Despite a global understanding of and emphasis on water as a scarce resource, South Africa is not taking sufficient cognisance of the future risk of water security and its potential impact on business and the domestic, industrial and mining sectors, says research and consulting firm EY climate change and sustainability services associate director Thomas van Viegen.
“South Africa needs to navigate the risk of water scarcity, particularly the associated business risks, and [determine] an encompassing strategy for water security for the next ten years,” says Van Viegen. He adds that industry still does not understand water scarcity and security in terms of business risk and risk profiling.
Van Viegen suggests that water crises could occur if countries do not adapt to climate change, noting that water- and climate-related risks, listed sixth in the World Economic Forum’s (WEF’s) ‘Global Risks 2015’ report, indicate a “greater incidence of extreme weather, such as floods, fires and storms” – all of which have occurred in South Africa over the past year and a half.
The report also rates water crises as “the greatest risk” worldwide, with countries’ failure to mitigate and adapt to climate change ranked fifth in the top ten global risks. In the 2014 WEF report, water scarcity was ranked third on the global risk register in terms of business risk – above aspects such as global governance failures.
Van Viegen highlights that a new entrant in EY’s 2014/15 report, which ranks business risks for the mining and metal industries internationally, is the risk of access to water and energy, which is ranked tenth among the top ten business risks.
“Access to affordable water and energy is becoming increasingly difficult, particularly in South America and Africa, while increasing energy costs and competing water demand in several mining and industrial areas are starting to have a greater impact on costs, operational abilities and liabilities,” he says.
Moreover, with the global demand for energy expected to increase by 36% by 2025, this risk is compounding each year, says Van Viegen, emphasising that water scarcity is also an issue demanding strategic and practical response.
Water risk is flagged in the Greenbiz’s ‘State of Green Business 2014’ report, which focuses on sustainability risks for business. However, Van Viegen notes that, while water featues more on companies’ radars as a key risk, this awareness did not translate into action, as the Greenbiz 2014 and 2015 reports indicate a slow uptake from businesses regarding water security.
Van Viegen recommends several considerations for businesses and industry, emphasising the paradigm shift needed with regard to water use and its future risk profile.

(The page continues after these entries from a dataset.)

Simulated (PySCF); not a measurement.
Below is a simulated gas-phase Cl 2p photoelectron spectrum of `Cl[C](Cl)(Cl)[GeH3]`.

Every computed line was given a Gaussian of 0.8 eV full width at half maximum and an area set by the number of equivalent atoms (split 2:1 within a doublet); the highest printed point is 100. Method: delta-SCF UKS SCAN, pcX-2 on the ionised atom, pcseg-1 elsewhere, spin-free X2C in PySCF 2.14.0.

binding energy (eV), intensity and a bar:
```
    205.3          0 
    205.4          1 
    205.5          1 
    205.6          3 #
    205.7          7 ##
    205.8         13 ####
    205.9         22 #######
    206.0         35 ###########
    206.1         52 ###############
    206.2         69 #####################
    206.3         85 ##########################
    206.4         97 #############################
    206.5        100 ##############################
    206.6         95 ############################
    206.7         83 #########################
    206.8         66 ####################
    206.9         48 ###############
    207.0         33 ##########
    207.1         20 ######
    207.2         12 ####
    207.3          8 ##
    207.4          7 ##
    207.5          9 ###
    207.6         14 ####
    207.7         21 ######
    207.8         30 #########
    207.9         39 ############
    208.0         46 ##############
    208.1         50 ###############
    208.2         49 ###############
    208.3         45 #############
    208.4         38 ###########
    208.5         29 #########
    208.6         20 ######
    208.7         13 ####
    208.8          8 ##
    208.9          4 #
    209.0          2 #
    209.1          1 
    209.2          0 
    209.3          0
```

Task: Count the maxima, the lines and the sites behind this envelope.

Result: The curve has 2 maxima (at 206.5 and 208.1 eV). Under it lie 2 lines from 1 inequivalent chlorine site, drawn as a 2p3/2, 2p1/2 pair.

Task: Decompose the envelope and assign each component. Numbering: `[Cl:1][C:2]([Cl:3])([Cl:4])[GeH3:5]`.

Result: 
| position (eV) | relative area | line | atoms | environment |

“It is imperative that water should feature on a company’s risk register to ensure that it is easy to identify any related business risks,” he stresses, further highlighting the increasing pressure from investors to investigate portfolios in South Africa. “Institutional investors are attempting to divest from high water-risk investments, placing increased focus on businesses’ management of scarce resources.”
Further, Van Viegen believes that increased water scarcity in South Africa will result in an increase in the price of water, adding that the South African water-pricing tariff has been unrealistic.
Van Viegen also notes that companies should consider resource use management and that, because water is a shared resource, there should be shared responsibility and sufficient management in industry.
He also explains that, as there are multiple demands on the same resource, there will be increased competition over the next ten years for currently stressed resources, particularly water and land, for domestic, agricultural and industrial use, notwithstanding conservation requirements.
“We need to significantly consider the water risk South Africa is facing – which is key. Local industry stakeholders need to be proactively involved across all spheres, particularly when considering creative partnerships between the private and public sector to manage water-quality issues.”
Van Viegen believes that industry is still in a difficult position, however, as the economic growth and development path favoured in South Africa’s National Development Plan is significantly water intensive.
“We need to accelerate development in the country but we need to do it responsibly and evaluate the sustainability of this growth path in the long term, as South Africa cannot afford a water-intensive growth development strategy when facing water stress,” he concludes.